Hunt: Growth, change in future for Southern Baptist Convention
Last Modified: Wednesday, October 21, 2009 at 9:57 p.m.
Underwood - Church growth and other planned changes are on the way for the Southern Baptist denomination, according to Johnny Hunt, president of the Southern Baptist Convention.
Hunt was in the Shoals on Wednesday night at Underwood Baptist Church. He was the guest speaker on the final night of the church's annual Bible conference. The event began Sunday.
Jason Moore, associate pastor at Underwood, said Hunt was invited because his message would coincide with the challenges faced not just at Underwood but at other churches.
"Each speaker we've had since Sunday has challenged us as a church to refocus our priorities, and that is to put Christ first and to reach the lost," Moore said. "These are things we're called to do in the community, and (Hunt's) message is a culmination of that as a call to action for Christ."
Hunt was elected for his second term as president at the Southern Baptist Convention in June. The convention is held every other year. Hunt is the pastor at the First Baptist Church in Woodstock, Ga., just outside of Atlanta.
Southern Baptists are among the most numerous in the Protestant Christian faith in the United States and the Shoals.
During his tenure as president and even before, he said he's seen the denomination become stagnant, with dips not just in membership but in actual number of Southern Baptist churches.
"We need to get serious about planned church growth in our major metropolitan cities," Hunt said. "One hundred years ago, most of the population was in rural areas; the denomination is 145 years old. We've stayed where we are, but the people have moved away. We've got to get back to the people and where they are."
He said one of his goals as president is to establish more churches in the 100 largest cities in America.
Hunt also said more of the denomination's money needs to be dedicated to mission work abroad. One of the goals of Southern Baptists is to do missionary work, which often includes establishing churches and baptizing individuals into the faith.

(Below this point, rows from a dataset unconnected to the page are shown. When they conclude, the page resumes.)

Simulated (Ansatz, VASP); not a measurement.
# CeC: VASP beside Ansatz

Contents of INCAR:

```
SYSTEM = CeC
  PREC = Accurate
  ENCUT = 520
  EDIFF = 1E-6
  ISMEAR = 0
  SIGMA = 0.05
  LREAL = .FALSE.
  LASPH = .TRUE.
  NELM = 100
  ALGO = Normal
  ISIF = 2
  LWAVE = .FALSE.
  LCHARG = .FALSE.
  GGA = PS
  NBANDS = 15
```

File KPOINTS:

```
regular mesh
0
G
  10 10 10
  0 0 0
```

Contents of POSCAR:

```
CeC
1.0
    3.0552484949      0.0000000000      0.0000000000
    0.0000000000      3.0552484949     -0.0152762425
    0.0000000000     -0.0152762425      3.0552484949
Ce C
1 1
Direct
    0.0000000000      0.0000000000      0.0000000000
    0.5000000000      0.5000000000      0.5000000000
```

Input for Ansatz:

"We've got a lot of missionaries ready to go, but there's not a lot of money to send them, and it's not because of the economy," he said. "Fifty-eight percent of every dollar given to the state's cooperative organizations stays in the state, and that's too much in my
opinion."
Despite recent surveys from the Pew Forum for Research on Religion and the Public Life that indicate more and more Americans don't identify with an organized religion, Hunt said Christians, especially Southern Baptists, just need to do a better job of preaching the word of God.
"Indications I'm hearing show that more Americans are desirous of hearing the message than churches are there to tell," he said.
Hunt will be back in Alabama in November to be the guest speaker at the state's pastor's conference at Lindsay Lane Baptist Church in Athens.